Info > Year of publication: 2019 | Pages: 44 | Size: 13×22 cm | Volume Price: 10€ | Book’s webpage
Publisher: Monkeyphoto
The first story begins in a bar in Rome. I want to go to Tangier’s. “Tangier’s of Thieves” someone says. I say no, a “Tangier’s of poets“. But this is not the first one. To think of it better the first story starts on the Strait of Gibraltar, I am in Tarifa planning to catch the one-hour sail to Morocco by ship, but I have forgotten my passport at home. There is another story that concerns all the stories, those that do not end and pass from books, to thoughts, to frames in a movie with the vampires of the night.
I meet a long-lost friend in Tangier’s, it has been 10 years since we were last together and we jump back and forth in time. We wander the narrow alleys of the Medina, untill where we can catch a view of the harbour below. In the evening we go on the roof of our riad when the prayer of the muezzin rises, “Look, the sky glows in all the hues of pinks and yellows”.
Burroughs and Bowles, the myth of Tangier’s. Chiara and I take a 30-minute taxi ride out from the city centre to a famous beach. It is October, the wind is freezing, the ocean cold, we do not talk to each other anymore.
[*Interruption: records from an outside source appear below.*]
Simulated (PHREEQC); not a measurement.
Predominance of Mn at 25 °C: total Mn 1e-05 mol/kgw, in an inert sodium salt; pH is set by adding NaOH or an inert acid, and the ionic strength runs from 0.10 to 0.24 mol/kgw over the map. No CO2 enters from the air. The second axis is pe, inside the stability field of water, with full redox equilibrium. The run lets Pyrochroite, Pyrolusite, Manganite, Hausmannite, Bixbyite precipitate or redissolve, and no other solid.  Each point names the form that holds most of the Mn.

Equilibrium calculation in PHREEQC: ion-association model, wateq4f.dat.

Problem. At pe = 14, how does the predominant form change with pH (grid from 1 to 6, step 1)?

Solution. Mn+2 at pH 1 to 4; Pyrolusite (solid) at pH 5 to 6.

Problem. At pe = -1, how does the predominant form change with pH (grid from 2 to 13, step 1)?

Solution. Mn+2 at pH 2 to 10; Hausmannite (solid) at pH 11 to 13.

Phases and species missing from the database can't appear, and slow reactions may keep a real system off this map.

In Bowles’ book a man and a woman bring their dying love to Morocco. They define the difference between a traveller and a tourist. They understand the only way to break-up is to die, while a distant sky continues to protect them. Jarmusch lovers never die, they cross the centuries and the city trapped in an endless moment.
We went to Tangier because there, in one way or another, it was easier to disappear.
The owner of our riad, an elegant man who arrived from Paris in his seventies, tells us the best thing to do is to do nothing. Instead we walk, we have too little time and do not wish to waste any. In the evening at dinner, we still mix the stories of people we know, how their lifes ended up, at least so far.
Only a long time after my return from this trip, I think about how I could reconstruct it all into a unique narrative and if it is possible something has mixed up every word, every beginning of/in a single story.
When someone asked him why he had spent most of his life in Tangier, Paul Bowles replied, “It was a coincidence.” Then he added that, compared to other places, it was “less affected by the negative aspects of contemporary civilization”. And if he was in the mood for confessions, he said that he was fascinated by the Jilala musicians who fell into a trance, and the network of invisible tunnels that witchcraft digs around the sleep.”